To start, I always focus on things that I know or enjoy. With my first novel, it was American history. I’ve had a love for it since I was a kid, so writing about the subject shouldn’t be totally mind-numbing. If you the author don’t have any  passion for what you’re writing, how can you expect the reader to give a damn? If the nugget of a story I begin with isn’t something I explicitly enjoy, it will almost always be an idea or concept with which I’m familiar (set in a city where I’ve lived or an area I’ve visited). Ideally, both criteria are met, and you’re off to a solid start. Writing about something you enjoy in a surrounding you know gives an author the best chance to make their story  jump off the page and grab someone’s attention.

A second source of ideas would be in current events. Take a look at the newspaper or CNN. What’s going on? Anything you find interesting? What’s affecting people in your community, your state, your hemisphere (at least those who speak a language that the book will be published in. They’ll be buying it, after all.) Grab a headline or two and run with it. This is the best part of writing…you get to make it all up. Always keep your eyes open for any wacky or fascinating idea or event that could turn into a novel. You never know where inspiration will strike.

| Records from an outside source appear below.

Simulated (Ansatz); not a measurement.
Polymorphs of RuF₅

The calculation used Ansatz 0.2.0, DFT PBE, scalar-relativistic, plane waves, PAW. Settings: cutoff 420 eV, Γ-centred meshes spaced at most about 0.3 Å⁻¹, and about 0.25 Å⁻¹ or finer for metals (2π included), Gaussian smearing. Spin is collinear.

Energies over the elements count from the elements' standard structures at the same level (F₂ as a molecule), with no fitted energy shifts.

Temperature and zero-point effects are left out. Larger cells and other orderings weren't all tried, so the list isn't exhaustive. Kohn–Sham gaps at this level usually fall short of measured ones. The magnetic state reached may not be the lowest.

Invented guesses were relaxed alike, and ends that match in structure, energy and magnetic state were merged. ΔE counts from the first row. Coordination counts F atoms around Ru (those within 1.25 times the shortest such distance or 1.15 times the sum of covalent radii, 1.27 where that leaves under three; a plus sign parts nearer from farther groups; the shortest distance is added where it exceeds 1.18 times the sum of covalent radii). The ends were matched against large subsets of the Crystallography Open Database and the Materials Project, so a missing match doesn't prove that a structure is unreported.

So let’s say you’ve got an idea. This idea is a barnstormer, is going to set the world on fire and finally let you tell your boss to shove it. Next step, nurture that wonderful little guy  by doing the right thing and creating an outline. (Again, this is what works for me. Some people undoubtedly love to just wing it-I can’t and I think it creates more headaches than it’s worth). Identify your major plot points. There should be at least three of them. Lay them out chronologically with plenty of room between for stuff to happen. Once you’ve done that, it’s time to head to the library and do some research. Or pull up a new browser. Whatever floats your boat. Regardless, now you have to do some research to fill in all the pages between your three or four or ten major plot points. For example, if your chosen subject is a story on cats overrunning the city of Paris (which may imply you’ve visited France and either have far to many cats or a major fear of the little critters), it would be a good idea to learn as much about the city as you can. Figure out what times in the past have seen feline infestation in the city, or what diabolical politicians would be the most likely to unleash their furry minions on the unsuspecting citizens of Paris. Whilst researching this subject, you may learn that Paris has more painting of cats in their famed museums than any other city on earth. That, my friends, would be a good thing to remember. How, or when you use it is up to you. You may never bring it up again, but I’d put it in my back pocket if I was you (actually if I was you I’d think of a new storyline, but that’s beside the point).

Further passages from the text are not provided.